10 CFB Things: Texas teams win ugly

The Texas Longhorns and Texas A&M Aggies won games they wouldn't have in years past, while the SMU Mustangs won a game nobody wins ever.

Here's a recap of everything that happened in Week Nine of Texas FBS ball so you can be prepared for the Sunday dinner and Monday water cooler conversations. 

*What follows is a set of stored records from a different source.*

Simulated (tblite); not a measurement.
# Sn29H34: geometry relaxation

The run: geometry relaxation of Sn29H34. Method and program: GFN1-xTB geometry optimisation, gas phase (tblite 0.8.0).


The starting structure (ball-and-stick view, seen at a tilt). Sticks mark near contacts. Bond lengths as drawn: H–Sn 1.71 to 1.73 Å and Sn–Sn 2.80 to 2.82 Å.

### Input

1. The Texas and Texas A&M teams of yesteryear don't win on Saturday

Texas A&M head coach Mike Elko said after the LSU win that this is a real program and not some politician talking fast and BSing, a not-so-thinly veiled shot at his former boss, Jimbo Fisher. Elko earned the right to cut a WWE promo on Saturday night. The Aggies are the SEC’s sole undefeated team in conference play after winning a prime-time conference battle they’ve repeatedly lost in years past. Last season, it was a 42-30 loss to No.14 LSU. In 2021, Texas A&M was 7–2 before a 29-19 loss to No. 12 Ole Miss and eventually fell to 8–4. It was 7–2 in 2019 before back-to-back losses to Georgia and LSU.

Similarly, the Texas Longhorns in the early Steve Sarkisian years would’ve let last week’s Georgia loss beat them again against Vanderbilt, like when they started 4–1 in 2021 and fell to 5–7 after blowing a 28–7 lead to Oklahoma. 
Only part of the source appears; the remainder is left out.